Truth table and the validation of a relation between two statements.

Question

If $a$ has a property $b$ and having the property $b$ implies a property $c$, does it mean that $a$ has the property $c$? How can the truth table be use to validate that?

Answer 1

This idea is best represented by predicate logic. To say that something has the properties $b$ and $c$, in predicate logic, is represented by formulas as:

• $Bx$: $x$ has the property $b$
• $Cx$: $x$ has the property $c$
• $Ba$: a has the property $b$

Given these formulas, you can construct the proposition $ \forall x[Bx \implies Cx]$. This is read as "For every $x$, if $x$ has the property $B$, then $x$ has the property $C$." The universal quantifier $\forall x$ generalizes the idea so that it can be applied to any specific circumstance. In this case, the specific circumstance is $Ba$, that is, $a$ has the property $b$.

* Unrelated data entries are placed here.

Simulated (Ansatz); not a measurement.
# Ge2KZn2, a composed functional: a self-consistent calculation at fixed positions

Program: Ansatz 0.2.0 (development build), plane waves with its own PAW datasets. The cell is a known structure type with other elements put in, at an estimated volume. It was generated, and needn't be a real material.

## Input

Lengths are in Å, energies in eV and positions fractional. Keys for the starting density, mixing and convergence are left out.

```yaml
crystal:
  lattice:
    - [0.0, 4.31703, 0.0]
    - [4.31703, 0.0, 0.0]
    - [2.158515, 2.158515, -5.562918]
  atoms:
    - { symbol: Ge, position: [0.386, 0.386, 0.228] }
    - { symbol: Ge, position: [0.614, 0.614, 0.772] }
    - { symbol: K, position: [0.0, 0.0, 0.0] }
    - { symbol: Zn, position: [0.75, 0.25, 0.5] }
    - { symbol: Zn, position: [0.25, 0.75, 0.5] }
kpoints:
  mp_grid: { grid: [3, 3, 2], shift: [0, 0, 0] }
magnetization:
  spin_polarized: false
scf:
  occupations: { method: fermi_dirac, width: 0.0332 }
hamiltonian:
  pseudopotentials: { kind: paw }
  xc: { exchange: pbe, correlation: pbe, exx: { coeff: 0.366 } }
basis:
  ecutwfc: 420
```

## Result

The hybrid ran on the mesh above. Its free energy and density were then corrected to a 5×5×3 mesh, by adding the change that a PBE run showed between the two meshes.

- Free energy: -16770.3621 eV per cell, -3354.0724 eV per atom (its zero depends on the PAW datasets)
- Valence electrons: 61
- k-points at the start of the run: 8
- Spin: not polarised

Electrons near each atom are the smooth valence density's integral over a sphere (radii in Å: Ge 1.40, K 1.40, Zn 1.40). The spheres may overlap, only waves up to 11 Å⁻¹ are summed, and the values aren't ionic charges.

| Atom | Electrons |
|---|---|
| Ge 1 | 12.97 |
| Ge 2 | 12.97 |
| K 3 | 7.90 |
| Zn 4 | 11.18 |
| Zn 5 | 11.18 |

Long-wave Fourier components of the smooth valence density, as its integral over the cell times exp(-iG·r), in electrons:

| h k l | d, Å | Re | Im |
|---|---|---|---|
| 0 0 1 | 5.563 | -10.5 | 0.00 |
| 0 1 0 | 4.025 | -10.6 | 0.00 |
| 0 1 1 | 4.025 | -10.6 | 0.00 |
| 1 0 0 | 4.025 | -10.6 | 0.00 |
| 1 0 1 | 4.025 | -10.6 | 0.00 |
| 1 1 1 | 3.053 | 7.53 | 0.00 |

This leads to the following proof:

\begin{array}{l} & \{1\} & 1. & \forall x[Bx \implies Cx] & \text{ Premise }\\ & \{2\} & 2. & Ba & \text{ Premise }\\ & \{1\} & 3. & Ba \implies Ca & \text{ 1 Universal elimination }\\ & \{1,2\} & 4. & Ca & \text{ 2,3 Modus ponens }\\ \end{array}

Therefore, claiming that $a$ has the property $c$ can be proven by predicate logic, but the ideas of predication and quantification are a little too involved to be captured by truth tables alone.